Medal of Honor Winner
Medal similar to the one awarded Capt. Wood, and Capt. R. H. Wood’s Grave Marker located in Woodburn Cemetery
Some 30 years after the end of the war, Civil War veterans were awarded Congressional Medals of Honor, the nation’s highest award for heroism in battle. Capt. R. H. Wood of Woodburn, a company comander in the 97th Illinois Infantry Regiment, was one of the first to receive his medal, given for service before Vicksburg.
An account of the action which resulted in the awarding of the Congressional Medal of Honor to Capt. Wood appeared in the Feb. 2, 2000 issue of the Bunker Hill Gazette-News. It follows:
For superb gallantry and reckless indifference to death and danger, there is nothing in military history to excel the conduct of the “forlorn hope” that led the general assault on Vicksburg on May 22, 1863.
An extract, published in Volume 1, Deeds of Valor, published in 1907 gives a brief story about the unsuccessful charge on Vicksburg and shows that Captain Wood led one of the groups of volunteers, “The Forlorn Hope” at Vicksburg.

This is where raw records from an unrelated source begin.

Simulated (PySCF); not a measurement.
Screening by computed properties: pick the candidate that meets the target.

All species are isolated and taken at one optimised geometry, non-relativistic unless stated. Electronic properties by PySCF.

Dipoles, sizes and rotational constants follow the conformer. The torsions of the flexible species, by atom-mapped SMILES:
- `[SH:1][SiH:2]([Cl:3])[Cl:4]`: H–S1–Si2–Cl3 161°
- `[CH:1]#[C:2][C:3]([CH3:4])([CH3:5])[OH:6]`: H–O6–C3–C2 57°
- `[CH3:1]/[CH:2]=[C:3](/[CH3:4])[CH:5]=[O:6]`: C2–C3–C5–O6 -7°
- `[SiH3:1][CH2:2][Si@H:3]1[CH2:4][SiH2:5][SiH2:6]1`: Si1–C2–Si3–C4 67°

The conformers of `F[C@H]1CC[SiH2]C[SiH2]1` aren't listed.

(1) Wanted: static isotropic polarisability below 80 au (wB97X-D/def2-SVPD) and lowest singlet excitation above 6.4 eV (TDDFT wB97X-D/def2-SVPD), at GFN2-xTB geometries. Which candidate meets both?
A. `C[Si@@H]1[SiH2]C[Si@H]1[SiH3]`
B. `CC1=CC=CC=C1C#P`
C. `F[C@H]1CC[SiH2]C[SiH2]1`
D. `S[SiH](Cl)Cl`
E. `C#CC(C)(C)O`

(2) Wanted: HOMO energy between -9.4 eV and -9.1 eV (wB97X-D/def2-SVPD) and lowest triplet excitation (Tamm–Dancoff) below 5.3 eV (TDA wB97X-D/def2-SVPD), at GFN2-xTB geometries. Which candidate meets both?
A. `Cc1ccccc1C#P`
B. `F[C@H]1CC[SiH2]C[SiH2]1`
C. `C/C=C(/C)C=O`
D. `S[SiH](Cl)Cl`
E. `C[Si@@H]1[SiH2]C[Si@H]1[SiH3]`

General Grant had encircled the city on three sides with a line of battle twelve miles long, and on the Mississippi, which formed the fourth side, were Admiral Porter’s warships. The strength of the enemy had been greatly underestimated, and it was decided to make an attempt to take the city by storm.
Vicksburg had a natural barrier on its west with 200-foot bluffs protecting it. The Confederates had surrounded it with a chain of forts, extending along the bend of the river for about seven miles. These forts were 200 yards apart, connected by high dirt walls and protected by a ten-foot ditch or trench with slanted sharpened stakes.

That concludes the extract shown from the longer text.